Final answer:
To find the angle between the vectors u = (4, 2, 0) and v = (−2, 4, 4), we can use the dot product formula. The dot product of u and v is 0, and using this value, we can calculate the cosine of the angle between the vectors. The cosine of the angle is 0, which means the angle is 90 degrees or pi/2 radians.
Step-by-step explanation:
To find the angle between two vectors, we can use the dot product formula: \( \mathbf{u} \cdot \mathbf{v} = \| \mathbf{u} \| \| \mathbf{v} \| \cos \theta \).
Given that \( \mathbf{u} = (4, 2, 0) \) and \( \mathbf{v} = (-2, 4, 4) \), the dot product is \( \mathbf{u} \cdot \mathbf{v} = (4)(-2) + (2)(4) + (0)(4) = -8 + 8 + 0 = 0 \).
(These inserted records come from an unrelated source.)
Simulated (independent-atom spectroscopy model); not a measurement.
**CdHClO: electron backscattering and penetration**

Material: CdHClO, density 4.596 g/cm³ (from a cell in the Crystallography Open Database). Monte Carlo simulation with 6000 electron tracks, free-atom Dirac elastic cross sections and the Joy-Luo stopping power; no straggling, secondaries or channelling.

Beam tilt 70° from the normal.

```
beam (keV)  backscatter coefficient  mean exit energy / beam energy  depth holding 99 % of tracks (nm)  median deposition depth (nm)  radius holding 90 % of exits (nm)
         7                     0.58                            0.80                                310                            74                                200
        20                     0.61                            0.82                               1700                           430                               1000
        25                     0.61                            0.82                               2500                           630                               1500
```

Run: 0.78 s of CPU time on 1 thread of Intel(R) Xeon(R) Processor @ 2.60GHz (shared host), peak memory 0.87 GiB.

Therefore, \( \cos \theta = \frac{ \mathbf{u} \cdot \mathbf{v} }{ \| \mathbf{u} \| \| \mathbf{v} \| } = \frac{0}{ \sqrt{4^2 + 2^2 + 0^2} \sqrt{(-2)^2 + 4^2 + 4^2} } = 0 \).
Since \( \cos \theta = 0 \), the angle between the vectors is \( \theta = 90^\circ \) or \( \frac{\pi}{2} \) radians.